Purpose-Driven Meetings
In too many organizations, meetings are unstructured and produce no measurable outcomes. Meetings abound for the purposes of disseminating information, gaining compliance and gathering opinions. While necessary, these functions can be covered by other, more efficient means than gathering 15 people in a conference room. The best meetings have the purpose of moving projects forward, have a structured agenda, and well organized participation. They produce concrete action items that engender real time-bound obligation on the part of their designees.
"To-Do"s That Are Done
Action items should be bounded in number, agreed to by the obliged parties, committed to and measured for timely completion. This is often not the case and many organizations lack the information systems needed to comply. Purpose-made computer systems or Microsoft Office are fine vehicles for ensuring that do’s get done, but sticky notes and whiteboard charts will also suffice.

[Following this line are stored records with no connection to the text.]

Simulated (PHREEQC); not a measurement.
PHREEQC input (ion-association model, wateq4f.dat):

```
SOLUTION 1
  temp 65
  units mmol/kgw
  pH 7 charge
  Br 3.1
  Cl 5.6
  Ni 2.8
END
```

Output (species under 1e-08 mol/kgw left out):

Measurement-Driven Culture
Project status and progress and action item success are only part of a larger culture of living by measurement. Huntzinger and Hall point out that creating and living by a focused, relevant set of predictive measures is not only difficult but runs counter to many financially-oriented cultures and systems. Developing an infrastructure to support this is harder still, but again can be accomplished by simple handwritten public charts almost as well as by complex programs or interlinked systems of spreadsheets (which often remain inscrutable to all but their authors).
Accurate Data
Of course measures that are not accurate, that are too aggregated or disaggregated or not timely will lead to badly directed actions. The best systems are no guarantee of accurate data.
Information Repository and Retrieval Mechanisms
Data alone can overwhelm us; we need patterns and stories created from the data and then the means to retrieve and recall those patterns and stories when applicable. Computers and systems can help us here, but social networks and cultures of storytelling are usually far more critical.
Management
Patrick Lencioni, in his recent fable/novel (The Three Signs of a Miserable Job; Jossey Bass, 2007), shows managers how to get the most out of the people in their organizations. He shows that managers have a three-part obligation to their employees. They must give employees a tangible, measurable means for assessing their success or failure so that they can see that they are dong a good job or gauge their progress or level of contribution. They must show employees how their work makes a difference to others, so that they can understand in turn their relevance to the enterprise. And they must take a real interest in their employees so that they know that their boss and fellow workers know who they are and that they are cared about.
This human side to management is another essential component of overcoming resistance to change, and complements the more mechanical actions listed above.
Personalities
Many managers are poorly equipped in practice to create the necessary impact on the emotional, financial and physical needs of their employees to enable true change. This is sometimes due to the very skills that made them excel as functional employees and led to their selection as leaders. Marshall Goldsmith provides excellent guidance in his many books on how to detect and overcome the outsized personality traits that produce shortfalls in so many leaders. Chief among these winning-but-crippling flaws is the need to win at all costs and in all situations—when it matters, when it doesn’t and when it is totally beside the point.
These flaws can be overcome by directed coaching. Marshall recommends teaming with a mutual coach to reach directed goals. In this way managers can improve their effectiveness, execute appropriate management, leverage the appropriate infrastructure and finally drive actions for change.